The title to the former Rath Packing Co. Administration Building will soon be back in the hands of the city of Waterloo.
That’s a good thing. But now what?
The neighborhood in which it sits has been waiting for nearly a decade as once-promising reuse efforts have fizzled.
First off, the city had to regain possession. That hurdle was cleared last week when District Court Judge Brad Harris approved an order granting title to the city after a private developer failed to renovate the long-vacant structure at 1515 Sycamore St.
“While this past developer was not quite the answer in the end, we are in conversation with a few developers from out of state right now on the potential of a project for the building,” said Community Planning and Development Director Noel Anderson.
“We will continue to talk with the different parties, see what their plans are and how they can fit into that area and benefit the Rath neighborhood area and the city of Waterloo as a whole, and hopefully move forward with some agreements in the next several months,” he added.
The city acquired the 200,000-square-foot building in 1985 when Rath Packing Co., once the city’s largest employer, was liquidated after more than 90 years in business through bankruptcy proceedings. It was later added to the National Register of Historic Places but remained empty as the city was unable to attract a redevelopment project.
City officials were working on plans to demolish the building in 2008 when Mako Waterloo Corp., led by California investor Bruce DeBolt, stepped forward with a renovation plan.
The initial agreement called for the city to donate the building and surrounding property to the company for $1 and required the city to remove asbestos, which ultimately cost $257,000. Mako agreed to spend an estimated $1.5 million refurbishing the structure.
The company installed some new windows but failed to meet the July 2011 deadline to complete the work. The deadline was extended to Sept. 13, 2013, after DeBolt ran into issues with financing.
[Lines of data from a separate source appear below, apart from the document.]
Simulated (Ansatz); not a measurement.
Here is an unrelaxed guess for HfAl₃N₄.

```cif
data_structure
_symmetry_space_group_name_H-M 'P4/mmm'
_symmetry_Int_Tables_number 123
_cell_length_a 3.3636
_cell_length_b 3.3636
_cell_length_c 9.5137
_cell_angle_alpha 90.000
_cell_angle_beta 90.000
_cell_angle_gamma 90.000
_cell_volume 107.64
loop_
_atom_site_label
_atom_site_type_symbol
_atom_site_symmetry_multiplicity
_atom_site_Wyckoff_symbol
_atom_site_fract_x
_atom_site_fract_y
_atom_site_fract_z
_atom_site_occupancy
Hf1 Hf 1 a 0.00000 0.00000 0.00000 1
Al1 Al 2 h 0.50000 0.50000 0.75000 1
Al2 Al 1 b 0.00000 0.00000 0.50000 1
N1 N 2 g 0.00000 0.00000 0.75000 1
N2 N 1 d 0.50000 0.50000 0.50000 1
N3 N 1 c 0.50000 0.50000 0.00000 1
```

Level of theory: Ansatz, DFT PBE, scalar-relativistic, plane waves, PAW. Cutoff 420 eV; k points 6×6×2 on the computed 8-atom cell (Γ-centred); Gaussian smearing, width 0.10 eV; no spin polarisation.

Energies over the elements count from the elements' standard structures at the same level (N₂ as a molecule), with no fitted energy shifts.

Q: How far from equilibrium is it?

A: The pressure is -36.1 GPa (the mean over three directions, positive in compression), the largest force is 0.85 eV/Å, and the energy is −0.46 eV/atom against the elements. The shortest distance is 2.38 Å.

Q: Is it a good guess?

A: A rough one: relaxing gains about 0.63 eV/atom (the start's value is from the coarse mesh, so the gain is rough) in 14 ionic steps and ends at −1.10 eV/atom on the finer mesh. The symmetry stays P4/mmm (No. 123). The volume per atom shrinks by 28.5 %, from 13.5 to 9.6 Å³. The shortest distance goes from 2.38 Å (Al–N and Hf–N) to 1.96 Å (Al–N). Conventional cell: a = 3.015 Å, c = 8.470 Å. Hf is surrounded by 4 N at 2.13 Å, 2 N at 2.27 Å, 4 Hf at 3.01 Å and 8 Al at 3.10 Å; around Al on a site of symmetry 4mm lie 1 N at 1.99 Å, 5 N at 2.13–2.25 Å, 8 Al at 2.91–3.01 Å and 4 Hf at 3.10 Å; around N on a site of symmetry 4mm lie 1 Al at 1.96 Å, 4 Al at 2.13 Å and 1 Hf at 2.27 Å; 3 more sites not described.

In July 2013, the developer was given another extension. City Council members voted unanimously to give Mako Waterloo Corp. until September 2014.
Finally, last summer, the city went to court seeking to regain title after DeBolt’s similar project in Sioux City filed for bankruptcy protection. Mako Waterloo also had failed to pay property taxes on the Rath building, which has become a haven for squatters.
It was the end of a potential deal that initially held so much promise.
The building still sits empty in an area where other improvements have been realized over the past several years.
The neighborhood deserves better.
After filing to get the building back, Anderson had stated:
“If we get the building back we will work to evaluate any potential redevelopment. If we are unable to find someone in an acceptable time frame to the council, we will move towards demolition. Let’s hope we can find someone to redevelop it.”
So, it will be up to the council to determine what an acceptable time frame is.
As we’ve stated before, we don’t begrudge city officials for attempting to do the right thing. And we were solidly behind the initial agreement with Mako Waterloo. It seemed the perfect solution.
Now, we would be interested in hearing what a reasonable time frame should be. The city should set a strict one.
Another decade of dilapidation is not acceptable.